Wednesday, August 18, 2010


This one sounds like it's apples and apples. But first, let's figure out relationships: in 2007, the company Cadbury Schweppes spun off it's American beverage unit, creating the company Dr Pepper Snapple. Dr Pepper Snapple makes Mott's Apple Juice at its plant in Williamson, New York. Workers at the Mott's plant have been on strike since May.

What's this about? According to a NY Times article, Dr Pepper Snapple wants to cut wages and benefits, despite earning record profits last year. According to Mott's, they want to get their worker's pay and benefits more in line with "local and industry standards," claiming that average pay and benefits are less in the area. The company motive seems to be to further increase profits, based on the "fiduciary responsibility to operate in the best interests of all its constituents, recognizing that a profitable business attracts investment, generates jobs, and builds communities."

Oh what a steaming heap of bullshit! The translation here, in case it's not too obvious, is that corporate greed is the name of the game - "hey, the financial industry got away with it, why not us?" Contrary to Dr Pepper Snapple's statements, the best way to attract investment, generate jobs and build community is to demonstrate that a company can pay and treat it workers well and respectfully and still be profitable. Touting the fact that their workers are well paid and the company is profitable could help lift the "local and industry standards" that are likely less than a living wage.

Wouldn't it be nice to see more companies talking about corporate responsibility in terms of social, economic and environmental sustainability instead of more profits for shareholders (and I bet Dr Pepper Snapple execs aren't taking a pay cut)?

Mott's workers aren't the only ones being set up for a loss; area apple growers are about to start harvesting, and lower production at the Mott's plant - which is still operating with replacement workers but at about 1/3 capacity - can have a devastating impact on growers.

There are some good companies around, but I would say Dr Pepper Snapple isn't on that list.
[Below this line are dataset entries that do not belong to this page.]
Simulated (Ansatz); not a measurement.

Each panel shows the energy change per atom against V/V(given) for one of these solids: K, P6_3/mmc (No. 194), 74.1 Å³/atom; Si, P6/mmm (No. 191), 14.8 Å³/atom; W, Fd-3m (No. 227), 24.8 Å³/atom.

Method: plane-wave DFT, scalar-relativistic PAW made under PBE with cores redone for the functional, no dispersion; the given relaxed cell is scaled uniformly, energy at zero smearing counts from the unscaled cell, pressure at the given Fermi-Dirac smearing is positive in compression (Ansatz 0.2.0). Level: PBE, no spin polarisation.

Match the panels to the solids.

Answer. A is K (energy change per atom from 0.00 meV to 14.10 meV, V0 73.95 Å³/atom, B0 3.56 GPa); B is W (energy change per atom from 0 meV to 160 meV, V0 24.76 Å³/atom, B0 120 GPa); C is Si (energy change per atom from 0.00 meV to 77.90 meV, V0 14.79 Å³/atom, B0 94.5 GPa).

  1. I love that social responsibility,human compassion, and a business ethic still has a champion and proponent.

  2. In fact, according to the union (United Food & Commercial Workers) Dr. Pepper/Snapple paid CEO Larry Young $6.5 million in 2009. Also, the nytimes article says DPS lost $312 million in 2008 but, according to UFCW, that didn't stop DPS from raising pay of the top 3 execs 3 years in a row.